Old House Woodworking Project: telling a new story with an old house

By: Mark Clement , Contributing Writer
In: Uncategorized, Old House Musings

In our old house renovation we’re working on our home’s heart.

When I take stuff out–notably old lumber–I hold on to some. It won’t be used to re-build, but over the years I’ve felt there’s something in there, in that tree that grew several lifetimes ago and has sheltered generations, including ours. A story perhaps.

So I collected some old studs and boards from our various projects and waited.

Our wedding photo's frame made from old lumber, complete with and (and world's floweriest) wallpaper.

Our wedding photo

Then, Theresa and I got married.

We took photos, of course. And when they came back–with my bride radiant in her dress, fluttered ever so gently by the ocean breeze passing us like the current of our lives–the story of the old trees told itself.

The lumber used to build our house was rough-sawn (not planed smooth like today’s). And for some reason the carpenters who built this house toe-nailed (drove nails at angles) just about every connection. I have no idea why. So when I dislodged boards from where they’d been holding up the house, there were wire- and hard-cut nails piercing through corners at odd angles while the lumbers’ entire surface is a splinter waiting to happen.

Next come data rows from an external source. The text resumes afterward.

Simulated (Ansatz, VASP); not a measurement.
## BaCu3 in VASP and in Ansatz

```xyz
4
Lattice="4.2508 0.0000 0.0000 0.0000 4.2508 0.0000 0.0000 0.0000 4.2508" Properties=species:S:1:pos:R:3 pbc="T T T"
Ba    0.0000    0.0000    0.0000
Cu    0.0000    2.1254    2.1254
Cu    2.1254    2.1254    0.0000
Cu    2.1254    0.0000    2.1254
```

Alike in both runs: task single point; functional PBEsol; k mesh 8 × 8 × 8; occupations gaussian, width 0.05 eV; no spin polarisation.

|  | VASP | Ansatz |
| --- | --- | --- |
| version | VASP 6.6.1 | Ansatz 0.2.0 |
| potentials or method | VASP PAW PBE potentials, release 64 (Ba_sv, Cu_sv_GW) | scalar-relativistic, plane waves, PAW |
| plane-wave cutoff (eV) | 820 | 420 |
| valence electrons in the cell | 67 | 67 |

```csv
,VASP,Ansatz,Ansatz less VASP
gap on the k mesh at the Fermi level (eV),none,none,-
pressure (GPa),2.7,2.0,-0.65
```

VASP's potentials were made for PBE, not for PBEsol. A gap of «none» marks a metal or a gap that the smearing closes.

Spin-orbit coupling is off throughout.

It has to be handled carefully.

Yet, inside this material is the most graceful wood grain I’ve ever seen in wood that supports walls and ceilings. Wonderful growth rings layer upon layer, year upon year. In it’s heart, it is young and hopeful, beautiful and strong. It is, you could say, alive.

So I took some choice pieces, knotty, worn and somehow ready for a second chance. It took some time and a lot of patience, but I figured out how to make a picture frame for our wedding photo.

Modern fasteners (I fastened everything with pocket screws on the backside of the frame) hold it together. But the only ones you can see are the originals. To most people, I suppose, it’s just four old boards–you know…”distressed.” But to us, it’s more than that. Like our life together, it’s original. No store sells this. And we made it. Ourselves.

Maybe I’m over-thinking it, but that frame and what it’s made of is an emblem of our history, of our home’s shelter, and perhaps of our future together. It’s an emblem of the risk it takes to make our home and our lives better. Of our story, one made timeless, however, not by what is old but by what truly is timeless: Theresa’s heart.